Plant-based supporters would suggest that, in industry and regulatory documents, the terms ‘peanut butter’ and ‘coconut milk’ and the ‘meat’ or ‘flesh’ of a fruit are commonly used terms within the food industry and the cattle industry seems comfortable with those usages. And that plant-based meat is marketed in such a different way that you would have to be a ‘complete rube’, as I was (embarrassingly) quoted as saying in the Globe, to believe that someone would be confused.

Advocates for the meat industry would suggest that the difference between those classic examples, coconut and peanut butters, and the plant-based meat example is that plant-based meat is used in exactly the same manner as real meat, and thus confusion and market chaos ensues! Furthermore, bringing a product to market under the term "meat product" is a privilege: it’s highly regulated and inspected and experiences a thorough safety framework in a way that few other products do. AND, it’s in the regulations! So, the meat industry message ought to be clear: “simply enforce your laws, CFIA!”

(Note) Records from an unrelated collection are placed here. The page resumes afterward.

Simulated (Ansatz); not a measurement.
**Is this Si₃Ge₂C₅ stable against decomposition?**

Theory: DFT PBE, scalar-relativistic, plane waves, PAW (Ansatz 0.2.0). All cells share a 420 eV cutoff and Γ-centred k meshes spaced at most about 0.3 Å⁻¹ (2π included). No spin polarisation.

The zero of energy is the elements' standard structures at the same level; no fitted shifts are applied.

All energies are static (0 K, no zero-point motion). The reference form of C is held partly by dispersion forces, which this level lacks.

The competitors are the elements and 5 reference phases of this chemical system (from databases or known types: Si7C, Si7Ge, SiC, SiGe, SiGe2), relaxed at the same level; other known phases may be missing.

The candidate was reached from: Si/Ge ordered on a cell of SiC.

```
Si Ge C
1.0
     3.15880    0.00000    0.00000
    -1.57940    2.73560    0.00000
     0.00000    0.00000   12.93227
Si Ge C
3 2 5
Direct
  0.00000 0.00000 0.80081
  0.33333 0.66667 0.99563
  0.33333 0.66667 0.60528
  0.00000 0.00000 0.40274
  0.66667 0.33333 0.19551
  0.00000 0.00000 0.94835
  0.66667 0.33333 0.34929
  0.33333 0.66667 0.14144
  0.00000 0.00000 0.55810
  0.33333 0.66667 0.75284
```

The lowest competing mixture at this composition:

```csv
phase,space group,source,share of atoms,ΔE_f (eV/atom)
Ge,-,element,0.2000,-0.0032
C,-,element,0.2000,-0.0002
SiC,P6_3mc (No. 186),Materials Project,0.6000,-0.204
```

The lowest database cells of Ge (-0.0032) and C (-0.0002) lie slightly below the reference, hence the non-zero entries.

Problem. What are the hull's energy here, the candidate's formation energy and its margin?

We’ve seen significant litigation on these topics in the US, both in the civil context and involving the FDA, both of which we should hope to avoid in Canada. Silk soy and almond milks and yogurts, Horizon yogurts, Muscle Milk, Trader Joe’s alternative non-dairy products, Blue Diamond Grower’s almond milks are prime examples. In Canada, we already see a more moderated approach: the Blue Heron Creamery cashew cheese example, the path forward for CFIA was some clear product modifiers: “100% Dairy-Free Cheese” is acceptable. Now that the CFIA is clearly open to some additional modifiers to bring a non-compliant product using a defined term into compliance. Most regulators would have said to cashew cheese producers that it’s a slippery slope and that next you’ll have us calling plant-based meat “plant-based meat”. And indeed that’s where we are.

So, without tying itself into logical knots, I'm hopeful that CFIA finds some compromise and offers clear guidance. I’m curious to see where they land with plant-based meat. Hopefully this all stays out of the courts, but I’m not sure everyone is going to be happy once this has concluded.